Things Toronto Taught Me: Part Deux….. or Trois…..

So today I re-started my blog which I had inadvertently abandoned in favour of starting a Twitter business, moving, and getting a new job.  Okay, so the “move” was a 30-minute walk away from my other place, which I stayed at for about one night a month, but still.  I moved.

I got an e-mail that people liked my last post, so I’m gonna post another.  Just like that, you get more reading material.  I can see this becoming cyclic….. and I’m okay with that.

One category I forgot about was my “Things Toronto Taught Me” segment, mostly providing an outlet for my frustrations of society in the biggest city/metropolis/megasuperexpansivethingy in Canada.  Yes, Spell Check, I realize that isn’t a word, but thanks for providing it some colour.  Gahh, I’m in Canada, Spell Check — colour is supposed to be spelled with a “u”!  I digress.

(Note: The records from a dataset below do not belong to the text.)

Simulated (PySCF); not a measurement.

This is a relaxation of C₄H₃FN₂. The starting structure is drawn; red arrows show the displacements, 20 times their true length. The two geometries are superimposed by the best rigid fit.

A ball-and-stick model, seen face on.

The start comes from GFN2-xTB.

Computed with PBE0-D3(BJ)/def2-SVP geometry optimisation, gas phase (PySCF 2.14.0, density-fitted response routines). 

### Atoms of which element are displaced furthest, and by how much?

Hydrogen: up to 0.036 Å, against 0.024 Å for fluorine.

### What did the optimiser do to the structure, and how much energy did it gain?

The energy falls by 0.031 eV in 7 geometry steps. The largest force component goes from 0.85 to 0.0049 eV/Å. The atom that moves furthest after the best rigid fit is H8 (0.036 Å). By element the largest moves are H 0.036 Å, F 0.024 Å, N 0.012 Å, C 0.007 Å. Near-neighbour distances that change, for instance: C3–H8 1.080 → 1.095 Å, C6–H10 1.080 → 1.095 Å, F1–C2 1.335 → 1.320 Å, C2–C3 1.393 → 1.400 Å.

Today’s submission of factoids and junk I learned in the big T.O.:

  • Winter doesn’t really start until the snow sticks to the ground….. and that surprisingly won’t happen until the end of December (if then).  In Niagara where I grew up, we’d have snow right at the beginning, and a few weeks full of lake effect winter before Christmas arrived.
  • The sickest people in the city will always ride the TTC.
  • The ones hacking up a lung will always choose the seat next to you.
  • Some people are immune to winter.  This becomes especially evident on Friday and Saturday nights, particularly in front of clubs with long lineups.
  • This will always make me giggle to myself, and snuggle deeper into my sensible coat, double-mittens, and an awesomely fuzzy hat (if I can ever find one).
  • Uggs were not invented by Canadians.  At least I doubt it.  If they were, well I’m stumped.
  • Scarves better not go out of style.
  • What few animals there are in the city get dumber as it gets colder.  Today we almost ran over a squirrel who stopped in front of us and pretty much could have written the tunes for his own funeral by the time he realized he should turn back around.
  • It may not be winter, but it’s pretty flippin’ cold to me.
  • Swans must be pretty smug in the bird world at this time of year.  Okay Toronto didn’t teach me that, I just thought about it now.  But they’re probably all like, “I’m a swan, I’m white, nobody can see me, squawk squawk squaaaaaaaawk.”  Of course their honk is annoying as heck, so they’re probably just as much of a target as usual, just, you know, smug-er.

Um, so that’s all I have to say about that.

Stupid smug swans.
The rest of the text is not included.